Stories are important. And occasional dramatic conversion accounts allow us to feel that our group is okay (because “we found it”). But those stories are no more the norm in evangelical culture than they are in missionary meetings (but those stories are more fabulous).

So what about Militancy? The connection between militancy and evangelical identity became evident when I moved to Oregon 18 years ago. I knew I was arriving in the Great Unchurched corner of America. But the evangelical churches there seemed to thrive on being oppressed.

There’s good sociological background for this as well. Rodney Stark and William Sims Bainbridge, in A Theory of Religion (1996) applied rational choice theory to explain sect formation in market terms within the religious marketplace. Sect groups are innovative movements coming out of more established religious groupings. Because they claim a monopoly on truth, they can make high demands on their members. What Talcott Parsons called “boundary maintenance” is an essential part of keeping the group thriving. The “natural” progression is as follows: increased accommodation to society leads to better acceptance, which normalizes the organization, which then plants the seed for a new sectarian group to be pursuing the “real truth”.

Many of last month’s posts recognized the connection between contemporary evangelicalism and the modernist-fundamentalist controversies of the early 20th century. I have argued that a failure to make a clear methodological demarcation between fundamentalists and evangelicals is one source of lingering confusion about religious identity in America.

Putnam and Campbell’s American Grace (2010) documents the rise of evangelicalism up through the 1990s and its subsequent decline (as measured by percentage of the population). They attribute the decline to two factors: increasing religious diversity within the society and political overreach by evangelical leaders.

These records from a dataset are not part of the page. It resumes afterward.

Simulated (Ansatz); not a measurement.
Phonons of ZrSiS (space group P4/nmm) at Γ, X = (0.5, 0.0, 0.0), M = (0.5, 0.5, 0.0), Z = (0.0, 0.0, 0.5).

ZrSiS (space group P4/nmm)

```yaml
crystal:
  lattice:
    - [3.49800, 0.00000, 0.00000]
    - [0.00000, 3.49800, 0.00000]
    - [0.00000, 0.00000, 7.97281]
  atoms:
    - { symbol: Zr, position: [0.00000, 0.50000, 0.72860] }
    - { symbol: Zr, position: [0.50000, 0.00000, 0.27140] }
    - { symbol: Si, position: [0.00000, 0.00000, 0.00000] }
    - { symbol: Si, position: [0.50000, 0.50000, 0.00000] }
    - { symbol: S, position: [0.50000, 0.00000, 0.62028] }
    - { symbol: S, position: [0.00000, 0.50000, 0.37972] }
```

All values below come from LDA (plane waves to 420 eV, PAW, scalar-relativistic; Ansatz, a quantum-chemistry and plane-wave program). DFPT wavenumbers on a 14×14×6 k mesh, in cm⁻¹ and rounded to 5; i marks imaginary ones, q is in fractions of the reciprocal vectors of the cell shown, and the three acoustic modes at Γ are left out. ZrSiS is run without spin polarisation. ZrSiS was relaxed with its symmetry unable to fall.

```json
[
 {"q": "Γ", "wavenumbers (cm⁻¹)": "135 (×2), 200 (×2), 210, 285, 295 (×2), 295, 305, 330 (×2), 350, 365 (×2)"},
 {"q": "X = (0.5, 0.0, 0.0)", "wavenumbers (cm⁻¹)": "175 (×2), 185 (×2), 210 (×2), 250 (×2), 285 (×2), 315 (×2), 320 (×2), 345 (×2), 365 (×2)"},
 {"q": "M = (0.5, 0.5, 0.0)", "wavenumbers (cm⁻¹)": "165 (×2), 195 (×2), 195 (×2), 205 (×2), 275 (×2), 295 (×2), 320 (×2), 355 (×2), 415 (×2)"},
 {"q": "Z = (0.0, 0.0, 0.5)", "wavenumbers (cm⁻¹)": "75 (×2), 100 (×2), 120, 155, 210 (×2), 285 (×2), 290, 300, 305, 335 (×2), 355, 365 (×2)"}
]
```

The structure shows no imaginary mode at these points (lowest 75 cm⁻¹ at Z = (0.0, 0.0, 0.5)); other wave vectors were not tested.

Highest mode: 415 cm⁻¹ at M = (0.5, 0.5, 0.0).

Put in the context of the rise of the religious “nones”, heightened awareness of other religions and secular groups around the globe, tweets from evangelical leaders that dominate the blogosphere for days on end, and the largely partisan political activism of some evangelical groups, it’s difficult to maintain the Stark-Bainbridge monopoly on truth. In a postmodern age, separatism is hard to pull off at least at a large scale.

What remains, then, is the story of militancy. More than actual engagement in changing the culture, there is posturing and a search for opportunities to find offense (War on Christmas?). Evangelicals are involved in a paradoxical search for cultural acceptance AND the sense that they are victimized by the broader culture. (Frank Schaeffer had this excellent post (2013) recently on the history of this victimization and why it’s problematic.) The former loses the monopoly while the later inflates the costs of belonging.

If my analysis is even partially tenable, and evangelicalism is only dependent upon telling stories as its source of identity, the coming decades would appear to be very difficult for evangelicals. In short, evangelicalism will need to discover new stories and methodologies that work in a pluralistic society and avoid the dualistic thinking that has been part of the movement throughout much of its history.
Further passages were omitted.